You are correct that you need to look at $X \sim \mathsf{Binom}(n = 75, p = .2).$
Then the desired probability is $P(X \le 13).$ The normal approximation will be based on $\mu = np$ and $\sigma = \sqrt{np(1-p)}$ and the continuity correction
will use $P(X \le 13.5).$
The exact binomial answer from R statistical software is 0.3414, which would be tedious to find by using the formula for the binomial PDF and
adding probabilities $P(X=0) + P(X=1) + \cdots + P(X=13).$
pbinom(13, 75, .2)
## 0.3414021
A normal approximation using R gives 0.3325, but you will get a slightly
different approximation if you standardize and use printed normal tables.

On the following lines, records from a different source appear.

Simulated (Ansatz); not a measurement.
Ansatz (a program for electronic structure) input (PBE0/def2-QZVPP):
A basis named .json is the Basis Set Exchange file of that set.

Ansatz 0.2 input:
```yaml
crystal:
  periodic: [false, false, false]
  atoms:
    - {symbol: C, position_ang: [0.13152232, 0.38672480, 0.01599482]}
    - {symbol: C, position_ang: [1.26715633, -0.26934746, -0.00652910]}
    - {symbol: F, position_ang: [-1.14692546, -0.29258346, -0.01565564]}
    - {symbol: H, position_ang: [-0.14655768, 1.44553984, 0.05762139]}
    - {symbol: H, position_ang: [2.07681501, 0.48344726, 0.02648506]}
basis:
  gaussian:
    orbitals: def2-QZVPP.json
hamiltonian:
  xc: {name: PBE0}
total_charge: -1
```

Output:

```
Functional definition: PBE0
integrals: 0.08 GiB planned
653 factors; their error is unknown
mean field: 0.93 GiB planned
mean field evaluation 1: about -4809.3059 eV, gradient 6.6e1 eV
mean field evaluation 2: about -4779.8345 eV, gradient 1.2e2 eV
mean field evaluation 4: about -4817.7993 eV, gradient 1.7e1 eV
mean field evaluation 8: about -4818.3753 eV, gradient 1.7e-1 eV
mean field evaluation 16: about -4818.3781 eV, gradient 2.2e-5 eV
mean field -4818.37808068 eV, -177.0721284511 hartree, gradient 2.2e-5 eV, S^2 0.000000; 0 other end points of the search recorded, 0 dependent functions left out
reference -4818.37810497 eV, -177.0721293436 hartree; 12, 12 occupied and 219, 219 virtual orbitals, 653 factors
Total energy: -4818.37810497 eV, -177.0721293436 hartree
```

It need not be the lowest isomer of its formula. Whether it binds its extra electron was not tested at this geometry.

n = 75; p=.2; mu=n*p; sg=sqrt(n*p*(1-p))
pnorm(13.5, mu, sg)
## 0.3325028
In this problem the normal approximation is rough, you can see from the graph below that the normal approximation is a little too small. I will leave details of computing the normal approximation from tables to you. Here is a start:
$$P(X \le 13) = P(X \le 13.5) =
P\left(\frac{X - \mu}{\sigma} \le \frac{13.5-15}{3.464}\right)
\approx P(Z \le ??) = ??$$
Note: As @David comments, you correctly found $P(X = 13),$ but that is
not the answer to the question.